While it is generally understood that decisions of courts apply retroactively (as interpretations of the law) while newly enacted statutes do not (as pronouncements of new law) unless expressly provided by the statutory language, challenges to these principles often arise, especially when the decision or enactment modifies recoverable damages. In a victory for employers, Massachusetts’ highest court ruled last week that the 2008 legislation which created a “treble damages” remedy for violations of the Massachusetts Wage Act applies only to violations which occurred after the statute’s enactment date of July 12, 2008. Rosnov v. Molloy, 2011 Mass. LEXIS 735 (Mass. Aug. 31, 2011). This decision is in accord with a prior federal court decision. DiFiore v. Am. Airlines, Inc., 688 F. Supp. 2d 15 (D. Mass. 2009).

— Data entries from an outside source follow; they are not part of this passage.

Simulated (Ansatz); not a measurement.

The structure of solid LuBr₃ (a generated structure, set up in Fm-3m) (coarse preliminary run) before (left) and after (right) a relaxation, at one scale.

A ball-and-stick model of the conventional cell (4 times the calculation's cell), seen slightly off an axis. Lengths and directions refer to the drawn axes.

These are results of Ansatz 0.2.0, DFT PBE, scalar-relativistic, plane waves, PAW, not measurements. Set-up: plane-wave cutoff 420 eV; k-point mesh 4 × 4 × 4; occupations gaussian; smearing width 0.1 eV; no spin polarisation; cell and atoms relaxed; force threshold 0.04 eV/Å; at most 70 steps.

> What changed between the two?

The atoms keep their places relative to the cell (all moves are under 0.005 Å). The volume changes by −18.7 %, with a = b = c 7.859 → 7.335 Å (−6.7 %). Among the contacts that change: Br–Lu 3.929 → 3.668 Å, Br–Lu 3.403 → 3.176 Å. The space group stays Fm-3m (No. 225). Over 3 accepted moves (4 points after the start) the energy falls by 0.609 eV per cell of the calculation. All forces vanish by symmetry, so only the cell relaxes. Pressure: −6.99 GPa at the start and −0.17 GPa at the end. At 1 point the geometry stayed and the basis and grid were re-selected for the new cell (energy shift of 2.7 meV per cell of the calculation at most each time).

Rosnov concerned an attorney who worked for a separate law office and, after leaving that office, was able to prove at trial that she was entitled to a commission for a referral based on an oral contract. Following the jury’s verdict, plaintiff argued to the trial court that the treble damages provision should apply even though her claim was brought in 2007 and related to events occurring in an earlier time period. The trial court agreed, and awarded treble damages. In analyzing the case under the traditional rule regarding retroactivity, the Supreme Judicial Court of Massachusetts observed that “the distinction between legislation that concerns ‘substantive rights,’ and legislation that concerns ‘procedures’ and ‘remedies,’ has proved to be difficult to draw.” Nevertheless, the court ruled that “Absent an express legislative directive to the contrary . . . the mandatory treble damages . . . should not be retroactively applied.” Finding no such express directive, the court held that the provision did not apply to claims accruing before the enactment date of July 12, 2008.
While this ruling is favorable to employers, and hopefully will inform courts analyzing retroactivity of damages provisions under other statutes, such as New York’s Wage Theft Prevention Act (and the decisions to date have indicated the statute does not apply retroactively), the harsh reality in Massachusetts is that the treble damages provision remains applicable for wage claims accruing after July 2008, creating significant potential liabilities.